Key Takeaways:
- Sunshine Insurance could become China’s 10th listed insurer with its new Hong Kong IPO application, but has warned its profit could drop this year on falling investment returns
- Life and health insurance premiums contributed 66.8% of the company’s premium revenue in the first half of the year, accounting for 80% of its total embedded value
By Ken Lo
Investors looking for new Chinese insurance listings have faced a drought these past four years, with no new offerings since The People’s Insurance Co. (1339.HK; 601319.SH) made a Shanghai A-share IPO in November 2018. But a new ray of sunshine could soon brighten that corner of the financial sector with an application filed last week that would become the country’s 10th publicly listed insurer.
That application was actually a second listing attempt from Sunshine Insurance Group Co. Ltd., whose initial filing expired the previous week. The company is China’s 12th biggest life and seventh biggest property insurer, in a broader market seen to have huge potential due to a relatively low penetration rate. The deal is being underwritten by Huatai International, China International Capital Corp. (3908.HK), UBS Group and CCB International.

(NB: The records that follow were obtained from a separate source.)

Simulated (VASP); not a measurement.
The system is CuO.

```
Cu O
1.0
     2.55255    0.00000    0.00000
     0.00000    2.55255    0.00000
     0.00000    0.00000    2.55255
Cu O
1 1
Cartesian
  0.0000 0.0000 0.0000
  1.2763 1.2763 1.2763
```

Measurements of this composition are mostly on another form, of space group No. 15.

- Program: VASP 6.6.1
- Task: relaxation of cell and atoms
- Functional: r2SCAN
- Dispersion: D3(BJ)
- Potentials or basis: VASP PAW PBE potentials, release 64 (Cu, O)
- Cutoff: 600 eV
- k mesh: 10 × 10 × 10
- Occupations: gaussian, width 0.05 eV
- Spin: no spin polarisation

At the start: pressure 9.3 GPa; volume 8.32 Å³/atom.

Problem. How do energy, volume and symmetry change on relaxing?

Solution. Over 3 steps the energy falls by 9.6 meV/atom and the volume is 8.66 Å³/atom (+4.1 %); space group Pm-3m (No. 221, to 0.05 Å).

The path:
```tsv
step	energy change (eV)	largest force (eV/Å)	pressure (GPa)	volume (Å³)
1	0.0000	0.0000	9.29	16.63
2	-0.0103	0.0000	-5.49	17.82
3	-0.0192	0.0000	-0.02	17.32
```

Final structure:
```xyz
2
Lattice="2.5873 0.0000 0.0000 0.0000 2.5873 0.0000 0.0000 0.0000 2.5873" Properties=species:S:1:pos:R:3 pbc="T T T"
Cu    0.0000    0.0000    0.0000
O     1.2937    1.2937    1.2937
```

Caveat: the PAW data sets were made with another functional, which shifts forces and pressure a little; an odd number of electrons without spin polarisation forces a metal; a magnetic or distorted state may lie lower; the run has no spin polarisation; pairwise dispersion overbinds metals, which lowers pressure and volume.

Market sources say the company plans to start selling shares as soon as it receives the nod from the Hong Kong Stock Exchange, aiming to raise up to $1 billion and list by the end of the month.
The securities regulator on the Chinese mainland previously approved the insurer’s plan to issue up to 3.97 billion H-shares in Hong Kong.
Sunshine Property and Casualty Insurance was founded in 2005. After specializing in property insurance for two years, it added Sunshine Insurance Holdings and Sunshine Life Insurance to its list of corporate entities. With approval from the country’s former insurance regulator in early 2008, Sunshine Insurance Holdings was renamed as Sunshine Insurance Group and holds all the company’s operating units that span property, life, health and credit guarantee insurance as well as asset management services.
By the end of June, Sunshine’s life, property and casualty insurance units had 2,855 branches across China, covering most major cities and many smaller ones. Its sales network included 2,083 exclusive agents. The company had 31.5 million individual and 800,000 institutional clients by the end of June, with 416.27 billion yuan ($57 billion) in assets.
Outperforming five giants
Sunshine’s preliminary prospectus shows the company’s premium income rose steadily from 87.91 billion yuan in 2019 to 101.76 billion yuan last year, and was up another 14.3% in the first half of 2022 year-on-year to 62.95 billion yuan. But its investment income in the first half of this year fell 12.3% to 7.37 billion yuan due to weak markets. As a result, its net profit fell 2% to 1.79 billion yuan during the period, and it warned its profit could decline for the full year.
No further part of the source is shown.